United States v. Rodriguez-Ramirez
This text of United States v. Rodriguez-Ramirez (United States v. Rodriguez-Ramirez) is published on Counsel Stack Legal Research, covering Court of Appeals for the Ninth Circuit primary law. Counsel Stack provides free access to over 12 million legal documents including statutes, case law, regulations, and constitutions.
Opinion
FILED NOT FOR PUBLICATION DEC 14 2018 UNITED STATES COURT OF APPEALS MOLLY C. DWYER, CLERK U.S. COURT OF APPEALS
FOR THE NINTH CIRCUIT
UNITED STATES OF AMERICA, No. 17-50307
Plaintiff-Appellee, D.C. No. 2:99-cr-01274-PA-19 v.
HECTOR RODRIGUEZ-RAMIREZ, MEMORANDUM*
Defendant-Appellant.
Appeal from the United States District Court for the Central District of California Ronald S.W. Lew, District Judge, Presiding
Argued and Submitted December 3, 2018 Pasadena, California
Before: TASHIMA and IKUTA, Circuit Judges, and KENNELLY,** District Judge.
Hector Rodriguez-Ramirez appeals the district court’s denial of his motion
for a sentence reduction under 18 U.S.C. § 3582(c)(2). We affirm.
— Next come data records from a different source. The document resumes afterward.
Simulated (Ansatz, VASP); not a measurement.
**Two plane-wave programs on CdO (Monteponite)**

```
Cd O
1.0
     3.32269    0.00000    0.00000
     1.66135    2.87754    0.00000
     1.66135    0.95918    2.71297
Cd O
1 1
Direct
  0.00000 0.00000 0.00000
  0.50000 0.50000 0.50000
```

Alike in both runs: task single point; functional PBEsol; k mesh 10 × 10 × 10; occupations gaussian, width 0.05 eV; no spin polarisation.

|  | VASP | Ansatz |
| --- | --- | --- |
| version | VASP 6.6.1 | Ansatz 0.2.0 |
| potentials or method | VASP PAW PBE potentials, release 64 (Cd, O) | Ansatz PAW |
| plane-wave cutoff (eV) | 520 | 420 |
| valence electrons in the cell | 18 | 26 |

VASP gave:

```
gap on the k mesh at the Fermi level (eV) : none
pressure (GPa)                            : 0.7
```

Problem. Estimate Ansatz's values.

* This disposition is not appropriate for publication and is not precedent except as provided by Ninth Circuit Rule 36-3. ** The Honorable Matthew F. Kennelly, United States District Judge for the Northern District of Illinois, sitting by designation. The district court did not err in calculating Rodriguez-Ramirez’s amended
guidelines range. Consistent with § 1B1.10(b)(1) of the U.S. Sentencing
Guidelines, the court correctly substituted the new base offense level of 32 (which
was applicable to Rodriguez-Ramirez’s offense under the amended § 2D1.1(c) of
the guidelines) in place of the prior base offense level of 38, and then applied the
grouping rules under §§ 3D1.3 and 3D1.4 to arrive at a combined adjusted offense
level of 34. See United States v. Waters, 648 F.3d 1114, 1117–18 (9th Cir. 2011);
see also United States v. Leniear, 574 F.3d 668, 673 (9th Cir. 2009). The court
then correctly applied the three level adjustment for acceptance of responsibility to
arrive at a total offense level of 31, resulting in a guidelines range of 151 to 188
months, given Rodriguez-Ramirez’s criminal history category.
The district court did not abuse its discretion in weighing the factors listed in
18 U.S.C. § 3553(a) to conclude that a sentencing reduction was not warranted.
See United States v. Mercado-Moreno, 869 F.3d 942, 949 (9th Cir. 2017). It
adequately addressed Rodriguez-Ramirez’s nonfrivolous arguments for a reduced
sentence under 18 U.S.C. § 3553(a)(1). The court explained its reasons for
determining that—contrary to Rodriguez-Ramirez’s contentions—“the nature and
circumstances of the offense and the history and characteristics of the defendant,”
18 U.S.C. § 3553(a)(1), did not weigh in favor of a lower sentence. Among other
2 things, the court noted that Rodriguez-Ramirez participated in a violent criminal
enterprise, engaged in acts of violence, was part of a conspiracy to murder a fellow
gang member, and had a prior felony conviction for manslaughter. Nor did the
district court abuse its discretion in rejecting Rodriguez-Ramirez’s argument that
denying him a sentence reduction would create unwarranted sentencing disparities
with his codefendants, because they were not similarly situated to Rodriguez-
Ramirez. Finally, the district court’s assessment that the sentence of 235 months
was “not a substantial departure” from the amended guidelines range of 151 to 188
months was not a finding of fact, let alone a clearly erroneous finding of fact.
AFFIRMED.
Free access — add to your briefcase to read the full text and ask questions with AI
Related
Cite This Page — Counsel Stack
United States v. Rodriguez-Ramirez, Counsel Stack Legal Research, https://law.counselstack.com/opinion/united-states-v-rodriguez-ramirez-ca9-2018.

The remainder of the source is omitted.